At the Pen Festival 2010

At the Pen Festival 2010
© PEN American Center/Susan Horgan. All rights reserved. Please contact media@pen.org for usage and rights.

December 30, 2007

Why did you cut that great scene?

"Professor Allen,

I read your novel, All or Nothing. IT WAS AMAZING!!

It seems to be a very realistic view of gamblers and their addictions. I know that this novel is fiction, but I can't help but think that you got some of these ideas from your own personal experience . . . Were you ever sucked into the gambling world?

. . . one thing is that reading the passage of How I killed My Beloved Son on your website really helped me understand what was going on in the novel. I don't know why the publishers would make you take that out!! That was such a good chapter!!!

All in all it was a very great book. It only took me two days to read it, which hardly ever happens. I would love to read some more of your books! Which ones would you recommend that have that harsh reality tone? Keep up the great writing!

A. F. "

Thanks for the email, A. F., and for the great semester. It was fun having you in my freshman rhetoric class.

One of the first rules we learn in creative writing classes is "kill your darlings"; i.e., cut those sections, no matter how beautiful they are, that are preventing the work from being as strong as it can be.

Yeah, that happens sometimes. We have to cut things--things that we love--when we edit. It is hard for me to explain (now) why that particular section or any other was cut, but I do know that as we were working on the book, that part of it felt "wrong," either to me or to my wonderful editor Katie Blount, and so it had to go. There were other sections like that, well written passages that slowed the work as a whole, or great scenes that did not fit the overall feel of the book. I think the cuts worked--I like the feel of the book now.

[Check out my blog on Editors on my other blog site (Ing and Bling) at http://www.prestonlallen.blogspot.com/ December 8, What's It Like Working with an Editor?].
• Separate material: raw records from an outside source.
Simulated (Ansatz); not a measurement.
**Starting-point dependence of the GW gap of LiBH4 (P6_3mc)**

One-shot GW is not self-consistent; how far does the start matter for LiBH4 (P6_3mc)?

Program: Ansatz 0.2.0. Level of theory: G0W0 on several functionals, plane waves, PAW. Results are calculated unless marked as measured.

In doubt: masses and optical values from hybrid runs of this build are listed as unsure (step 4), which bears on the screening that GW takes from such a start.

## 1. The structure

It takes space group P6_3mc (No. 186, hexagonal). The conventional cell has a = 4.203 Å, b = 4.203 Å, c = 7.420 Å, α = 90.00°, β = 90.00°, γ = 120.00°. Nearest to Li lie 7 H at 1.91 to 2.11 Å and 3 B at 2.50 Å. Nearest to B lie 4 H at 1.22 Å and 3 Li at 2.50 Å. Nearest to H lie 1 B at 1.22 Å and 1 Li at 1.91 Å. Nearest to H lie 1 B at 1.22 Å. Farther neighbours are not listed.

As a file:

Ironically, A.F., some of those cut scenes (3 of them) have been published as stand-alone short stories, and some of them are the basis for the sequel (in progress), which may or may not be called "Son of a P." Yes, sadly, P's beloved son grows up to be a worse degenerate even than his father.

The other book of mine that you might check out that comes close to having that "harsh reality tone" that you speak of is HOOCHIE MAMA--it is gritty and harsh, but as a thriller it deals with a "less real" kind of reality than we encounter in ALL OR NOTHING.